RELATED: 13 Cross Training Exercises Runners Can Do At Home

Lucie Hanes, an avid trail runner, rock climber, and recent second-place female at 2023 Leadville 100, who lives in Eagle, Colorado, shares: “I can’t say that I climb for the sake of benefitting my running or vice versa. I do them both because I love them both equally and couldn’t imagine my life without them. But I do see a lot of benefit for ultrarunning specifically from climbing because it works the entire body and builds a foundation of well-rounded strength that a lot of runners miss out on. The upper body strength and core strength helps as the legs fatigue at long distances. For that reason, I think that climbing or other strength-based sports offer the best cross-training for runners, because we’re already getting plenty of cardio in.”

Rachel Drake, a Nike-sponsored professional trail runner from Portland, Oregon, shares: “I truly believe that we all run faster when we’re happy. Aside from physiologic benefits of cross-training, there are real positive or negative emotional and mental impacts as well, depending on what activities you enjoy. If you enjoy a particular cross training activity, do it! I went splitboarding while I was in the thick of training for the U.S. Olympic Trials Marathon. Most would argue that this is not ‘optimal’ training, but I think the joy that it brought me led to a net positive in my ability to deliver on race day. Conversely, if you force yourself to spend hours doing an activity you do not enjoy, while it may boost your fitness in some ways, if you’re miserable I think it will lead to a net negative with your running and in life.” 

Cross-training offers a wide range of benefits for athletes across various disciplines. Allen draws on her experience in tennis and endurance sports, highlighting how cross-training like cycling and skiing can stress the cardiovascular system without impact, aiding recovery and reducing breakdown during training. Hanes emphasizes the synergy between climbing and ultrarunning, noting that climbing’s full-body engagement and strength-building contribute to better-rounded physical preparedness. Drake adds a psychological dimension, emphasizing the emotional wellbeing brought by enjoyable cross-training, asserting that happiness and diverse activities not only foster overall fitness but also positively impact race day performance and life satisfaction.

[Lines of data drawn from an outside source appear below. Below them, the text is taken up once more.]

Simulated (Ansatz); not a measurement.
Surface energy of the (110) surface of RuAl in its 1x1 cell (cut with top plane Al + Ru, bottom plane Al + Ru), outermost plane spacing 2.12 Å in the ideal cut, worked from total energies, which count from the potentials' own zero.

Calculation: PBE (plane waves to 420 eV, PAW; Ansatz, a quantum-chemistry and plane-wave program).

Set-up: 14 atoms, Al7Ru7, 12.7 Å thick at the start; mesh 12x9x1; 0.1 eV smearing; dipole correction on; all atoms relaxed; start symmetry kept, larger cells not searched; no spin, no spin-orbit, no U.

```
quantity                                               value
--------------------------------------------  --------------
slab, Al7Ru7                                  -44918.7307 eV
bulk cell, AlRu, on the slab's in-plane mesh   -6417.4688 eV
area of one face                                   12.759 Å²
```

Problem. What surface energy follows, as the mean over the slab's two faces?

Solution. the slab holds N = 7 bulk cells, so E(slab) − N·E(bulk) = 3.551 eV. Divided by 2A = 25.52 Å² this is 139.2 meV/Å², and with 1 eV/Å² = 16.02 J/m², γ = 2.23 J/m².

What types of cross-training are best for runners?

Rachel Drake: “Biking, splitboarding, cross-country skiing, hiking and weight training are all other ways I like to move my body outside of running. I don’t think any of these endeavors necessarily compete or interfere with running, but rather enhance running because they can all help bolster your cardiovascular system without the impact of running.”

Lucie Hanes: “Alongside ultra trail running, I’m also an avid rock climber! I actually climbed before I ever ran. I mostly sport climb and have achieved the 5.13c/d level, and have recently started working on my first 5.14a. I’m really proud to be participating in both sports at an advanced level and feel that it says a lot about my passion for exploring the limits of my body in relation to nature. I do notice energy losses by training and participating heavily in both, and have to be very intentional with my training schedule, fueling, and rest to make sure that I stay healthy.” 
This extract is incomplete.